In short, areas where voting turnout is low lose influence in government and the money and services that come with it.

But there's something even more basic at stake when it comes to getting counted in the federal Census that's conducted every 10 years. If you don't get counted, this principle might read, then you simply won't count — for anything.

That's why a current effort by some Latino clergy to encourage a Census boycott by illegal immigrants makes little sense.

It's not that these ministers and priests, members of the National Coalition of Latino Clergy & Christian Leaders, fear Census takers will report illegals to Immigration and Customs Enforcement, leading to their deportation. This has never happened, and the Barack Obama administration vows to keep that record intact.

They Have It Backward

Nope, the convoluted reasoning of these religious “leaders” holds that by becoming statistically invisible, the 11 million or so illegals residing in this country will be able to push Congress to move on immigration reform that includes a pathway to citizenship for them. Huh? Becoming invisible will somehow give illegals more clout?

Are these people kidding?

No, they're not, and their effort could lead both illegal immigrants and the states where most of them reside — principally California — down an unprecedented primrose path to disaster.

It's not just that California is so strapped it was forced to issue IOUs earlier this summer. It's not just that the state budget crunch led to serious proposals to cut out all government-funded health care for illegal immigrants and their children. It's not just that the fiscal crunch spurred calls to ban illegal immigrant children from public schools — even though the U.S. Supreme Court has repeatedly forbidden this.

All those areas and more would worsen if illegals refused to be counted, because federal funds (that means tax dollars from California, which already gets back far less than its citizens put into the U.S. Treasury) are allocated on the basis of population. Don't get counted, and the flow of federal money that now funds most health care for poor children here will slow down.
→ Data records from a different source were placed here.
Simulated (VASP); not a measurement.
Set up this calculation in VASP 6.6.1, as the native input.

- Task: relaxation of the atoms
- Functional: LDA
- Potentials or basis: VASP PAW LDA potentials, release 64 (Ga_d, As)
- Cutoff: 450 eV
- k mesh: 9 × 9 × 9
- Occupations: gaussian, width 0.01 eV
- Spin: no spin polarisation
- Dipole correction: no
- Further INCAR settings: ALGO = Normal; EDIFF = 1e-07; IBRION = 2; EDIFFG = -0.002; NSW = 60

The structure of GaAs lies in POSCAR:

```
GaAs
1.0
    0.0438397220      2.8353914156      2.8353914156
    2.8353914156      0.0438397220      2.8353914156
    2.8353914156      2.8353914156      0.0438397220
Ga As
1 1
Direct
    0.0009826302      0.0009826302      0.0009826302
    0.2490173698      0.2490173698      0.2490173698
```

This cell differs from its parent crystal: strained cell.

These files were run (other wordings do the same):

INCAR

More Ways Latinos Would Be Hurt

Federal highway funds would also be reduced, along with the subsidies that now pay the bulk of the cost of buses and mass transit rail cars used by illegals and citizens alike. That would mean more potholes, less new pavement, fewer freeway widening projects and cancellation of many bus routes.

But not getting counted would also produce precisely the opposite effect the anti-Census Latino clergy hopes to achieve.

For political district lines are drawn on the basis of population. The more people in an area, the more Assembly members, state Senators and members of Congress an area will get.

Don't get counted and places like East Los Angeles and the agricultural areas of the Central Valley and parts of San Francisco and its East Bay suburbs will get fewer districts. Fewer districts in those areas would mean fewer Latino faces in Congress and the Legislature, which in turn would mean fewer politicians pushing for the immigration reforms sought by the clergy group.

Because illegal immigrants in California were undercounted by an estimated 750,000 in the last Census, Latino areas are already under-represented. Make the undercount significantly worse and representation will be even lower.

There's some anecdotal evidence the proposed boycott is gaining momentum. It doesn't take much to persuade people already afraid of detection and deportation to keep their heads down.

The only good things that have happened on this question are that other Latinos are fighting to overcome the boycott call. “This would be a phenomenal stride backward in the strides we have made to make sure we are equal,” said Arturo Vargas, executive director of the National Assn. of Latino Elected and Appointed Officials, who calls the boycott plan “wildly irresponsible.”

He and others point out that the idea of non-cooperation plays directly into the hands of anti-illegal immigrant groups who want the undocumented to enjoy no rights or public services. Outfits like the Washington, D.C.-based Center for Immigration Studies have long contended counting illegals skews the one-person, one-vote principle that controls the shaping of political districts. They argue it should be one-citizen, one-vote. In fact, that's how elections are conducted, but citizenship and immigration status do not now control the preliminary political steps that come before the actual vote.

That's why it takes far fewer actual votes to win a seat in Congress or the Legislature from predominantly Latino districts than in places like coastal Orange County, San Diego or San Francisco.

All of which means the clergy behind this proposed boycott is promoting one of the most self-destructive plans in American political history. One hopes their spiritual advice is more sound than their political acumen.